12

I know that I can create an immutable (i.e. thread-safe) object like this:

class CantChangeThis
{
    private readonly int value;

    public CantChangeThis(int value)
    {
        this.value = value;
    }

    public int Value { get { return this.value; } } 
}

However, I typically "cheat" and do this:

class CantChangeThis
{
    public CantChangeThis(int value)
    {
        this.Value = value;
    }

    public int Value { get; private set; } 
}

Then I got wondering, "why does this work?" Is it really thread-safe? If I use it like this:

var instance = new CantChangeThis(5);
ThreadPool.QueueUserWorkItem(() => doStuff(instance));

Then what it's really doing is (I think):

  1. Allocating space on the thread-shared heap for the instance
  2. Initializing the value inside the instance on the heap
  3. Writing a pointer/reference to that space into the local variable (thread-specific stack)
  4. Passing the reference to that thread as a value. (Interestingly the way I've written it, the reference is inside a closure, which is doing the same thing that my instance is doing, but let's ignore that.)
  5. Thread goes to the heap and reads data from the instance.

However, that instance value is stored in shared memory. The two threads might have cache-inconsistent views of that memory on the heap. What is it that makes sure the threadpool thread actually sees the constructed instance and not some garbage data? Is there an implicit memory barrier at the end of any object construction?

Scott Whitlock
  • 13,739
  • 7
  • 65
  • 114
  • I think [this discussion](http://bytes.com/topic/c-sharp/answers/277909-does-threadpool-utilize-memory-barrier) involving Jon Skeet does touch on the same issue I'm thinking about. – Scott Whitlock May 29 '15 at 13:58
  • What is a thread-shared heap? Ain't all heaps thread-shared? – Thomas Weller May 29 '15 at 14:12
  • @Thomas - I suppose `BinaryHeap` doesn't have to be shared if you don't want it to be. :) I was just emphasizing the fact that the heap is shared by all threads, not trying to single out one-of-many heaps. – Scott Whitlock May 29 '15 at 14:14
  • Ok, for me, `BinaryHeap` is a class, not a real heap, even if the name suggests that. I could also create a class called `Register` but it will not be a CPU register then... – Thomas Weller May 29 '15 at 14:21
  • @Thomas - yes, I was kidding – Scott Whitlock May 29 '15 at 15:02

2 Answers2

10
  • Writing a pointer/reference to that space into the local variable (thread-specific stack)
  • Initializing the value inside the instance on the heap

No... invert them. It is more similar to:

  • memory for the object is allocated
  • the constructor(s) is (are, base classes) called
  • the reference to the memory/object is "returned" from the new operator/keyword,
  • the reference is "saved" in the var instance (= assignment operator)

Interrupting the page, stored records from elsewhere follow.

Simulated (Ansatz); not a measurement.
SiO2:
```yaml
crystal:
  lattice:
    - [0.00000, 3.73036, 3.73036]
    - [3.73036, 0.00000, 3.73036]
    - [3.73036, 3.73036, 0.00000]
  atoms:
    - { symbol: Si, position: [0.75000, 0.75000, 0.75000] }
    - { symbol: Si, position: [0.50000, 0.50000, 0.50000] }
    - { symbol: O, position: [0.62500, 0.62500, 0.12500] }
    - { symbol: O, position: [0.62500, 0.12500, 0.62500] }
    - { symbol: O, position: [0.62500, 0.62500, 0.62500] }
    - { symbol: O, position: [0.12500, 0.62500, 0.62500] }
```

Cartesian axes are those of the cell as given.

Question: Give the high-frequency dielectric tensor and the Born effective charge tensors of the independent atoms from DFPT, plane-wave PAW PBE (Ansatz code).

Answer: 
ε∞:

You can check this by throwing an exception in the constructor. The reference variable won't be assigned.

In general, you don't want another thread being able to see semi-initialized object (note that in the first version of Java this wasn't guaranteed... Java 1.0 had what is called a "weak" memory model). How is this obtained?

On Intel it is guaranteed:

The x86-x64 processor will not reorder two writes, nor will it reorder two reads.

This is quite important :-) and it guarantees that that problem won't happen. This guarantee isn't part of .NET or of ECMA C# but on Intel it is guaranteed from the processor, and on Itanium (an architecture without that guarantee), this was done by the JIT compiler (see same link). It seems that on ARM this isn't guaranteed (still same link). But I haven't seen anyone speaking of it.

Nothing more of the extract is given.